It's 2018 and the whole world has their 2 cents about everything, but let's dial in on this topic about shaming single mom's, shall we. More specific unmarried single moms.
I came across a post on a social platform that was shaming unmarried mom's for giving their children their fathers last name. *insert moment of silence*
First of all, why is it any of your business? It's not. Second of all...why are you mad?
I'm jumping right off the curb on this one and into the context. For those who do not know me, I am a single mom. So let's declare what that is. A mother who has a dependent child(ern) and is and is the head of her household.

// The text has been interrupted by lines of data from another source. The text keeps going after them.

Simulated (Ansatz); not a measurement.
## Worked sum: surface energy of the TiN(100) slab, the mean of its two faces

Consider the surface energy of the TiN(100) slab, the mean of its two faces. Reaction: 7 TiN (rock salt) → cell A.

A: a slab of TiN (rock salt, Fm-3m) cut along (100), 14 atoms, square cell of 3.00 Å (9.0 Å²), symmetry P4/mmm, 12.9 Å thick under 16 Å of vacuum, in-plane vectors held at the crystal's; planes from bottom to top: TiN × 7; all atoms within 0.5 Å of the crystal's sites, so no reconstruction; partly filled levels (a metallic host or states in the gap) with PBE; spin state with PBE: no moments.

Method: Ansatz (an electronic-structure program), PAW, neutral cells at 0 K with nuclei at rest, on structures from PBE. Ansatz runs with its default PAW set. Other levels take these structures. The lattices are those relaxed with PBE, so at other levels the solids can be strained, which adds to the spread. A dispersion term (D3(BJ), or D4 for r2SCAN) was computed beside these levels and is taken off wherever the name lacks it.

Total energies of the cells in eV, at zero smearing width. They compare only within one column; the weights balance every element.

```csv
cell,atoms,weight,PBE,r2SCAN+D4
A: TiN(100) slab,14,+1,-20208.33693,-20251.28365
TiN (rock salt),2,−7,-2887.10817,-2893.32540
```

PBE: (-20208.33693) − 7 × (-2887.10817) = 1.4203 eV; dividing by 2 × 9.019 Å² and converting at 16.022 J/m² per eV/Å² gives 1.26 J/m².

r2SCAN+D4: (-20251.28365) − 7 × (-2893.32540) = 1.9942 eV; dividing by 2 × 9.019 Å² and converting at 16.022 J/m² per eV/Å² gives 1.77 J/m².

Seems pretty simple, but of course, it's not. Single mom's are shamed for things left and right. They are given unsolicited advice, and led to believe that their situation is their fault.
Where is the support??? These comments and statements are mainly coming from women. Which is not shocking at all, sadly. These almighty sisters come in to spread their beliefs, turn up their noses, and judge. NOT TODAY! You're all up in the Kool-aid and don't even know the flavor!
Stop making assumptions on people's situations when you have no idea what's going on. You want to sit on your high and mighty horse and judge others. Meanwhile, the father of this woman's child is doing more for them than some of your no good ass husband's. Stop the madness!
I know some people may be thinking, this is coming from a defensive place, trust me it's not, it's all facts. Not to mention, some parents choose to co-parent, that IS a thing ya know. Just because you don't see a woman showcasing how much her child's father does for them, doesn't mean that he is no good and she is spiteful. Stop shaming people for living THEIR LIVES just because you feel like you "did it right." How about you use that energy to uplift folk, instead of being messy.
Yes, technically, I am a single mom. I didn't used to always own that title, because the judging committee used to make me feel that what I was doing was wrong because I wasn't married. That used to bother me to the core. But I learned to own who I was, as a woman and as a mom. I remember a very wise guy telling me once that, a family is one built on love, not the circumstances.
Being a mom is one of the most challenging jobs a woman will ever have in her lifetime. I used to feel that I was doing this mom thing all wrong because my family wasn't under one roof. I used to have this idea that once we were all under the same roof and were finally a two parent household, everything would come into play. That was until I started befriending more married friends. Happily married, might I add. I quickly came to realize that just because a husband was present didn't mean that they didn't feel the same pressure I felt as a mom. They often times, depending on their situation, also played the role of a single mom.
People's opinions, are simply that. What people are not allowed to do is shame me for living my life the way I choose. The way that works best for me and my child; my child who not only has his father's last name, but is a Jr.
Ladies, being a single mom isn't a shameful thing. I know most women wear this title proudly, but there are many out there who still struggle with this, as I once did. Don't let the outside world change who you are. You know the best decisions for you and your family. Being a single mom does not at all mean that you have to be a struggling mom, as the world likes to depict us. I just want to take the time to remind you that you are a powerful, courageous Queen! Don't ever let the world make you feel less than that.